First Publication
Published 7th October 1887 in the Civil and Military Gazette.
The story
Gunner Barnabas expatiates on the evils of the Temperance Movement in the army.
Barnabas also appears in the story “The Likes o’ Us”, and “The Last of the Stories”, both collected in Abaft the Funnel.
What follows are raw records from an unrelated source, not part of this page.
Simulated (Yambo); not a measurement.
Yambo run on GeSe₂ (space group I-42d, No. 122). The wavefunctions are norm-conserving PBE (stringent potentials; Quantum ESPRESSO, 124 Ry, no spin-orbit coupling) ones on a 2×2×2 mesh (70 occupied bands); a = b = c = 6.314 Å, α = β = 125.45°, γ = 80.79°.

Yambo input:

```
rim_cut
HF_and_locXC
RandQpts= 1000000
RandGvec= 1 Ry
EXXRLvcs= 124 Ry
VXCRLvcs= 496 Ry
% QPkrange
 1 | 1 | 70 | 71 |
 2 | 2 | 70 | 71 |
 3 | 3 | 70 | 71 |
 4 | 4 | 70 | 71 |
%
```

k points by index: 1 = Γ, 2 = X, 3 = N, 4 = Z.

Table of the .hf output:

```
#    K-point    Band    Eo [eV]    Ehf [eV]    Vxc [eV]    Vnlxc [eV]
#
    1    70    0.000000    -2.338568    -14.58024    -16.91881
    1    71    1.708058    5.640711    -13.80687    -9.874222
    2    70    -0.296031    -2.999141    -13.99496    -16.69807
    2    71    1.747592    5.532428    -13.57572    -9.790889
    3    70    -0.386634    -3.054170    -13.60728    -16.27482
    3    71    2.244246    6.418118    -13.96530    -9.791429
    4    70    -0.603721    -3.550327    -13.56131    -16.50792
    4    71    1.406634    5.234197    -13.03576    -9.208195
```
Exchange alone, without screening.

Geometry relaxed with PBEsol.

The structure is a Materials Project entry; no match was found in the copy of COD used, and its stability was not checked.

In Early Verse by Rudyard Kipling, 1879-1889: Unpublished, Uncollected & Rarely Collected Poems edited by Andrew Rutherford, there is a poem on the same subject as this story entitled “The Way av Ut” with Mulvaney as the main character. It was published on 8th October 1888 in the Pioneer and is concerned with the Black Mountain Expedition, which was carried through without any Field Canteens. The final stanza sums up the result:
Will they be long among the hills? My troth they will not so—
They’re crammin’ down their fightin’ now to have ut done and go;
For Bobbs the Tim’prance Shtrategist has whipped thim on the nail—
’Tis cruel on the Oirish but—ut’s Murther on the Kheyl!
Notes on the Text
[Page 432, lines 9 & 10] Atkins … Thomas The English soldier – Private of the Line.
[Page 432, line 29] Karachi then the most westerly port in India, now in Pakistan.
[Page 432, line 29] Bhamo a town on the Irrawaddi River, Burma, 200 miles upstream from Mandalay, and about 700 miles from the sea by the river. A very long way indeed from Karachi.
[Page 433, line 4] Fratton a suburb of Portsmouth, Hampshire,
England.
[Page 433, line 8] ’jim-jam’ batt’ry’ a mountain or screw-gun battery. Roger Ayers writes in his comments in “The Likes o’ Us”:
In his poem, “Screw-Guns”, Kipling includes the line ‘It’s only the pick of the Army that handles the dear little pets—’ and this was a fact. Since the two halves of the gun, weighing just over 200lb apiece, had each to be lifted from a cradle on the back of a mule at roughly shoulder height by three gunners. The height and physical strength requirements for mountain gunners were the highest in the army, the minimum height being six feet, which was two inches taller than the requirement for the Foot Guards.
Page 433, line 22] Commander-in-Chief’s house this indicates that this meeting was in Simla. Lord Roberts was the C-in-C at this time and his house was named “Snowdon”. See also page 435, line 16)
[Page 433, line 27] Blue Lights members of the Royal Army Temperance Association (R.A.T.A.). They wore a blue and white riband.
[Page 433, line 31] a Good Templar a teetotal member of the R.A.T.A. [ORG]
[Page 434, line 11] more chin does more talking.
[Page 436, line 3] lush (slang) alcoholic beverages.
[Page 436, line 26] Fut Foot, i.e., infantry.
[Page 436, line 29] pack-drill punishment-drill in Full Marching Order. In the Field Service Pocket Book of the time, ‘Light Marching Order’ in the infantry in 1882 consisted of: Rifle and Haversack, Waistbelt with pouches and 70 rounds of ammunition plus bayonet frog, bayonet and scabbard, knife and waterbottle. All this weighed 25lb 7 oz. ‘Full Marching Order’ added another 18lb 8 oz of Greatcoat, Cape and Valise. [R.A.]
[Page 436, line 32] the Widow the Queen (Victoria). Her much-loved consort, Prince Albert, had died in 1861 at the early age of 42. The Queen was heart-broken, wore black thereafter, and lived for much of the time in seclusion. She lived on until 1901.
[Page 437, lines 26 & 27] rammin’ double charges home in all of the references to this practice that have been found, it is the projectile that is doubled up, not the propellant, and was particularly effective at close range. This could, for example, be a bag of grapeshot rammed into the gun on top of a cannonball, or two canisters of musket balls, or two bags of grapeshot.
[Page 438, line 2] Hutup kurcha! or Khachchar or Khachar, meaning mule. The ORG did not consider Hutup to be a real word, but no doubt the command was understood by the mule. The sense of the expression is something along the lines of “giddy up mule!”.